Due to storage constraints, input data are not integrated to this repository. However, input and intermediary files required to run the analysis can be downloaded from a zenodo deposit. Alternatively, output files of the study can be directly downloaded from this repository. To run the following code, input and intermediary files must be downloaded in the /data folder. For example, in Linux:

# Create the data directory
cd builtup-classification-osm
mkdir data
cd data

# Download input and intermediary data
wget -O input.zip https://zenodo.org/record/1291961/files/input.zip?download=1
wget -O intermediary.zip https://zenodo.org/record/1291961/files/intermediary.zip?download=1

# Decompress the archives
unzip input.zip
unzip intermediary.zip
rm *.zip

Likewise, the Global Humans Settlements Layer is required to run the notebook 02-External_Datasets.ipynb:

cd builtup-classification-osm/data/input
wget http://cidportal.jrc.ec.europa.eu/ftp/jrc-opendata/GHSL/GHS_BUILT_LDSMT_GLOBE_R2015B/GHS_BUILT_LDSMT_GLOBE_R2015B_3857_38/V1-0/GHS_BUILT_LDSMT_GLOBE_R2015B_3857_38_v1_0.zip
unzip GHS_BUILT_LDSMT_GLOBE_R2015B_3857_38_v1_0.zip
rm GHS_BUILT_LDSMT_GLOBE_R2015B_3857_38_v1_0.zip
mv GHS_BUILT_LDSMT_GLOBE_R2015B_3857_38_v1_0 ghsl

Code

The code of the analysis in divided in two parts: the Python scripts and modules used to support the analysis, and the notebooks where the outputs of the analysis have been produced.

Notebooks

  • notebooks/01-Evolution_of_OSM.ipynb : Analysis of OSM data availability and its evolution from 2011 to 2018. Please note that this analysis requires additionnal files and softwares: the full historic OSM data dump (available through the geofabrik.de website for OpenStreetMap members, and the osmium command-line tool).
  • notebooks/02-External_Datasets.ipynb : Assessment of the GHSL and HBASE datasets in the context of our case studies.
  • notebooks/03-Buildings_Footprints.ipynb : Assessment of OSM buildings footprints as built-up training samples.
  • notebooks/04-Nonbuilt_Tags.ipynb : Assessment of OSM non-built polygons (leisure, natural or landuse objects) as non-built-up training samples.
  • notebooks/05-Urban_Blocks.ipynb : Assessment of OSM-based urban blocks as built-up training samples.
  • notebooks/06-Urban_Distance.ipynb : Assessment of OSM-based urban distance as non-built-up training samples.
  • notebooks/07-Comparative_Analysis.ipynb : Supervised classification of built-up areas.

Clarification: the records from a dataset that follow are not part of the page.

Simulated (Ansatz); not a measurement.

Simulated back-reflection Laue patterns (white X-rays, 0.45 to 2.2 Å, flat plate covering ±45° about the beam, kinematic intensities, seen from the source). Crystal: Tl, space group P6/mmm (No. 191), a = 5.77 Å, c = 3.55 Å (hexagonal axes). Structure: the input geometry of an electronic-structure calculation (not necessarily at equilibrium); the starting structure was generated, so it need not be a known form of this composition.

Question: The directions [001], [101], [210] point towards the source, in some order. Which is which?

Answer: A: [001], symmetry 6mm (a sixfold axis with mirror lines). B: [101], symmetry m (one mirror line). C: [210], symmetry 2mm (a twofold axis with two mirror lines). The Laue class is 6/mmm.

To run the notebooks, input and intermediary data must have been downloaded (see above). Additionnaly, the following pre-processing scripts must be executed:

python src/preprocess_reference.py
python src/preprocess_osm.py

The outputs of the other pre-processing scripts are already included in the intermediary zenodo archive.

Scripts

  • src/download_osm.py : script used for the acquisition of OSM data.
  • src/generate_aoi.py : script used to generate 40km x 40km area of interest for each case study.
  • src/preprocess_landsat.py : script used to mask input landsat data according to our areas of interest.
  • src/preprocess_osm.py : script used to produce the intermediary OSM products: rasterized buildings and non-built objects, urban blocks, urban distance, water mask...
  • src/preprocess_reference.py : script used to rasterize the reference polygons used as validation data.

Modules

  • src/metadata.py : used to access metadata specific to each case study.
  • src/landsat.py : processing of Landsat data.
  • src/raster.py : raster processing functions.
  • src/classification.py : supervised classification and performance assessment.